Debut challenge to UK 'unexplained wealth orders' puts definitions to the test
3 August 2018. By Ben Lucas.
A UK court hearing last week touched on a cast of exotic characters and settings, revolving around Mr and Mrs A, a jailed “fat cat international banker” and his high-spending wife, who ran through millions of pounds at Harrods and enjoyed two ultra-luxury UK properties.
But the High Court hearing was also worth watching for another, more important reason: It was plotting uncharted legal territory. For the first time, UK police were defending their request for "unexplained wealth orders," or UWOs, that would force Mrs A to show that her wealth was obtained legitimately.
UWOs were only brought into force in the UK on Jan. 31 and have never been tested in court before. The ones at issue in the hearing were the first to be requested and first to be granted.
UWOs are civil investigatory tools that can be used to force an individual “reasonably suspected” of being involved in or linked to serious crime or corruption to explain their relationship to the assets and how they were obtained, where there are “reasonable grounds” to suspect they wouldn’t have been able to afford them legitimately. They apply to assets above 50,000 pounds ($65,000).
But last week’s hearing focused on a second, less obvious scenario where UWOs may be sought: so-called politically exposed persons, or PEPs. The orders can be used to target politicians and officials from outside the European Economic Area, and individuals associated with them, with UK links, who are considered to present a higher risk of being involved in corruption. PEPs from the UK and Europe are exempt from these orders.
Arguments over what constitutes a PEP and whether a UWO’s target must be established as a PEP or not dominated the hearing. While the full significance won’t become clear until a ruling later this year, the arguments are important in helping to inform future cases.
— PEP talk —
The National Crime Agency, the UK’s lead agency for serious crime, applied for the UWOs to the High Court, which granted them in February, in a bid to make Mrs A explain the source of 22 million pounds used to buy two properties in London and southeast England.
The NCA believes the properties are ultimately linked to her husband, whom it argues is a PEP, and it became clear as soon as the lawyers locked horns in court that the definition of a PEP would be a central issue.
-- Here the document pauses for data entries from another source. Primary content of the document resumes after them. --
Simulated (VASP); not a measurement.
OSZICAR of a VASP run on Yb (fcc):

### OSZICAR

Mr A was convicted for fraud and is currently in jail in his home country — which was unidentified but is a non-EEA state — after having worked at a bank in that country from 1993 to 2015.
— Just a banker? —
Early in the hearing, Mrs A’s lawyer, James Lewis, argued that Mr A wasn’t a PEP but was instead a “well-known international banker at a commercial bank.” He later caricatured him as a “fat cat international banker” to underline his point.
He argued that Mr A wasn’t a PEP, saying that identifying someone as such would require “evidence that the state has entrusted you with public functions.” There was no evidence to show that this applied to Mr A during his time at the bank, Lewis said.
He also rejected an argument by the NCA that the definition of a PEP is intentionally broad because it is used to highlight a “risk” of potential money laundering or corruption.
Lewis argued that UWOs aren’t about identifying risk but are about investigating a well-founded suspicion, requiring the NCA to satisfy a much more tightly scripted definition when using this new order.
— Grounds for suspicion —
While the NCA’s lawyer, Jonathan Hall, countered this argument, he focused on making a case that the definition of a PEP wasn’t a critical determining factor in seeking a UWO.
The “primary condition,” Jonathan Hall argued, was proving to a court that there were “reasonable grounds” to suspect an individual had acquired assets that seemed too valuable in comparison to their known legitimate income.
Not until a later stage would there be a requirement to establish whether they are a PEP or show that the assets in question may be linked to serious criminality, Hall said.
Hall nevertheless pursued the argument that Mr A was a PEP. He argued that the country in question had been “directly involved” in his bank appointment because its shareholders had appointed him to his position, and the state held a majority share in the bank.
— Key question —
The hearing threw up other challenges, the relevance and importance of which the judge will also be forced to consider.
For example, Lewis produced lines of attack including the claim that his client would risk self-incrimination by responding to the UWOs, that the NCA had lacked enough credible evidence for the orders to be permitted, and that Mr A hadn’t had a fair trial leading to his fraud conviction so it shouldn’t be considered.
But at the end of the three-day hearing, Judge Michael Supperstone stressed the novelty of proceedings around the UWO regime and came back to the definition of a PEP as possibly the “most important” aspect.
His ruling on the challenge, due in September, is likely to give much-needed clarity on this broad term, and determine its relevance in the UWO process in future.